Notary Public Services
A Notary Public (or Notary or Public Notary) in the common law world is a public officer constituted by law to serve the public in non-contentious matters usually concerned with estates, deeds, powers-of-attorney, and foreign and international business. A notary’s main functions are to administer oaths and affirmations, take affidavits and statutory declarations, witness and authenticate the execution of certain classes of documents, take acknowledgments of deeds and other conveyances, protest notes and bills of exchange, provide notice of foreign drafts, prepare marine or ship’s protests in cases of damage, provide exemplifications and notarial copies, and perform certain other official acts depending on the jurisdiction. Any such act is known as a notarization.
A Notary Public is empowered by law and by custom and usage of notaries through the ages to
- Administer Oaths
- Attest Signatures
- Authenticate Documents
- Give Notarial Acts
- Take Affidavits (other than for the courts in Ireland)
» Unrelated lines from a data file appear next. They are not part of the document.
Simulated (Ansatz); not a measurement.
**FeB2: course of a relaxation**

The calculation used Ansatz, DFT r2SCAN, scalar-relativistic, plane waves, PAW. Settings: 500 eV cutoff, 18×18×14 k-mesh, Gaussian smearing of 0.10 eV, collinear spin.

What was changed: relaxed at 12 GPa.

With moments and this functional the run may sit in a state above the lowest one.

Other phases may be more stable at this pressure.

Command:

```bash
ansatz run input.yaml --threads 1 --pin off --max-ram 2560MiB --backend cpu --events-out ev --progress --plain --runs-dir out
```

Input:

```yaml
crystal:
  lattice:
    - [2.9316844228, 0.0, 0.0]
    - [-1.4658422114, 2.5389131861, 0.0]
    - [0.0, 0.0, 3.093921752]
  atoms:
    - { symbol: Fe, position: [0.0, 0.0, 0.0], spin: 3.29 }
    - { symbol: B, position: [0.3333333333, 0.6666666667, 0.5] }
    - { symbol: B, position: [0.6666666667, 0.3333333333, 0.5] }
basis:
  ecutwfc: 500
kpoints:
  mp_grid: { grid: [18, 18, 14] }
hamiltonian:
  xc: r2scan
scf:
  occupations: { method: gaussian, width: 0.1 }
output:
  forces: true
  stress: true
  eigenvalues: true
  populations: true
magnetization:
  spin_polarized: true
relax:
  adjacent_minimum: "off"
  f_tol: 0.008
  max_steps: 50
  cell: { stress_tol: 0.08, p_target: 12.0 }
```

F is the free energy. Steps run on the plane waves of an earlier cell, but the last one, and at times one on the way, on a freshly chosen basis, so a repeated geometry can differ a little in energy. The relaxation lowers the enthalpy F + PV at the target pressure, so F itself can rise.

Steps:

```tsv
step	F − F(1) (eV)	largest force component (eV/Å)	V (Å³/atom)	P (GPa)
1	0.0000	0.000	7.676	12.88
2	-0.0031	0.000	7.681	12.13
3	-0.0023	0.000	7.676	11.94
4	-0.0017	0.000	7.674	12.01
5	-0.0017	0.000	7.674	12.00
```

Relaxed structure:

- Take Affirmations and Declarations
- Receive and Make Protests under Mercantile Law, and issue notarial certificates in respect of documents and persons.
- Draw up Powers of Attorney and other legal documents customarily prepared by Notaries Public
A Power of Attorney is a document signed by one person (usually called the ‘donor’) giving another person (usually called the ‘donee’ or the ‘attorney’) power to sign documents on the donor’s behalf and to do such things in relation to his or her affairs as are described specifically (a limited power) or generally (a general power) in the document.
If, for instance, you are buying, selling or mortgaging property in a foreign country, it may be convenient for you to give a Power of Attorney to a person in that country, usually a lawyer, to deal with the transaction on your behalf. This will save you having to travel abroad to attend to formalities, and may help to smoothen out any problems affecting the transaction generally. In most cases, you will be required to sign the Power of Attorney in front of a Notary Public.
The Power of Attorney will usually be drawn up by the foreign lawyer to whom authority is to be given. This is because an Irish Notary Public cannot be expected to have a knowledge of different foreign languages or to be familiar with the relevant formalities regarding Powers of Attorney in different countries.
You will usually receive the Power of Attorney by e-mail from the foreign lawyer, often accompanied by detailed instructions about signing it. Bring the e-mail with you to the Irish Notary. This will assist the Notary Public in complying with the formalities of the particular country for which the Power of Attorney is intended. You should also ask the foreign lawyer (or the person appointed Attorney) if it is necessary to have the document ‘Legalised’ or Apostilled. These are different forms of official verification of signatures which the Notary Public will explain to you if necessary.
Powers of Attorney are important legal documents with potentially serious legal and financial consequences for the persons signing them. It is important, therefore, that you have competent advice as to the legal, financial and taxation implications of any intended foreign transaction and as regards the wisdom of giving a Power of Attorney to a foreign lawyer or other person whom you may never have met. As the Notary Public is neither the draftsman of the foreign Power of Attorney nor your legal adviser, it is a matter for you to have any foreign language document, which you intend to produce, properly translated before going to the Notary.
The Notary before whom you appear will require your assurance that you understand the document and its purpose and may require you to sign a formal acknowledgement to this effect. The Notary will however ensure that all other formalities regarding the execution of the Power of Attorney are complied with such as establishing identity and legal capacity, attesting your signature and providing a notarial act.
Notarising a document today requires the same anti-terrorism and anti-money laundering formalities as apply on opening a new bank account. The rules are very strict.
You must satisfactorily prove your identity and place of residence and the Notary must keep the identification records for five years.
This process has to be repeated every time you go to the Notary unless you have been with the same Notary within the previous three months.
You must prove your identity, and that means producing your original passport.
Lesser proof will only be accepted for compelling reasons which must be satisfactory to the Notary.
The Notary will give no assurances in advance that your substitute document of identification will be acceptable.
If your passport number is given in the document to be notarised, then the passport must be produced, without exception.
If any other identifying detail is given in the document to be notarised (such as Identity Card number or tax number), then whatever document proves that other detail must also be produced.
You must prove your current residential address by producing a recent utility bill (not being a mobile phone bill) addressed to you at your stated address within the previous three months.